Beta Version of the new guesser package and API
02 August 2022
02 August 2022
After testing the basic concepts of the new guess_TopologyAttributes API and making sure it initially works fine, it's now time to finish the beta version of our new API and guesser package.
Clean the Parsers:
The first step is to remove calling guesser methods inside all modules, and this takes place mainly inside parsers for masses and atom types guessing. To begin this cleaning process, I must make sure that removing these guessing processes and transferring them to the universe will not break any current default behavior. This was straightforward for most parsers, as most of them first guess atom types from names and then guess masses from the guessed atom types, which is the same behavior inside the universe using the BaseGuesser. For FHIAIMSParser, XYZParser, and Mol2Parser, masses are guessed from names (which is the same as the Element attribute for these parsers), this can be handled simply inside the guess_masses method of the DefaultGuesser by checking if the element attribute exit, so we can use it safely for mass guessing. The other special case we need to handle is TXYZParser, inside this parser masses are guessed from atom names and not atom types, so if we tried to guess masses by only checking for elements and atom types, the default behavior, in this case, will be broken. To solve this without damaging the default behavior for the rest of the parsers, we can pass a special **kwargs to the DefaultGuesser that indicates we are working with TXYZParser data, so we need to guess masses from names (so even DefualtGuesser has different contexts!).
Bond Guessing:
Bond guessing is treated in a special way inside the universe; the universe initiation already has a guess_bonds parameter, so we need to solve the conflict that may happen between this parameter and the to_guess one.

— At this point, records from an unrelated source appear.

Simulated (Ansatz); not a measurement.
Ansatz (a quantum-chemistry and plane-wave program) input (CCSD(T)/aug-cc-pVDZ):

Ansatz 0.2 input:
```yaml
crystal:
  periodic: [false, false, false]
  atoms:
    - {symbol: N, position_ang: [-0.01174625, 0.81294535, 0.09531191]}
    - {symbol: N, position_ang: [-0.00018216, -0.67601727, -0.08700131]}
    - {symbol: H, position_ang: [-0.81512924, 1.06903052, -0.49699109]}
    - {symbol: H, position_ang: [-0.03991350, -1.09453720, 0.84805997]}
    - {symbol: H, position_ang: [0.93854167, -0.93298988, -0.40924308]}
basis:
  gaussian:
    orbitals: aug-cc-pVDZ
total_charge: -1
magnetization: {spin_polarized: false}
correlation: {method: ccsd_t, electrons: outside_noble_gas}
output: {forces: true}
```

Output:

Case one: guess_bonds=True and to_guess contains ‘bonds’ value. Action: bonds are guessed
Case two: guess_bonds=False and to_guess contains ‘bonds’ value. Action: bonds are guessed.
The to_guess parameter has higher priority in this case, we can't deal with guess_bonds=False as an explicit order of not guessing bonds, it is more of a default value that we can ignore in this case.
Case three: guess_bonds=true and to_guess doesn't contain ‘bonds’ value. Action: bonds are guessed
In this case, guess_bonds are considered an explicit order for bond guessing, and it is important to keep it that way for not to break current behavior
Case Four: guess_bonds=False and to_guess doesn't contain ‘bonds’ value. Action: bonds are not guessed
Another issue with guess bonds is that it happens inside the AtomGroup not directly inside the universe, so we need to pass the context to the AtomGroup and handle the guessing process inside it. In addition, the guess_bonds method takes a vdwradii parameter, which is not part of the universe, so we need to pass it as a **kwargs to the guesser class.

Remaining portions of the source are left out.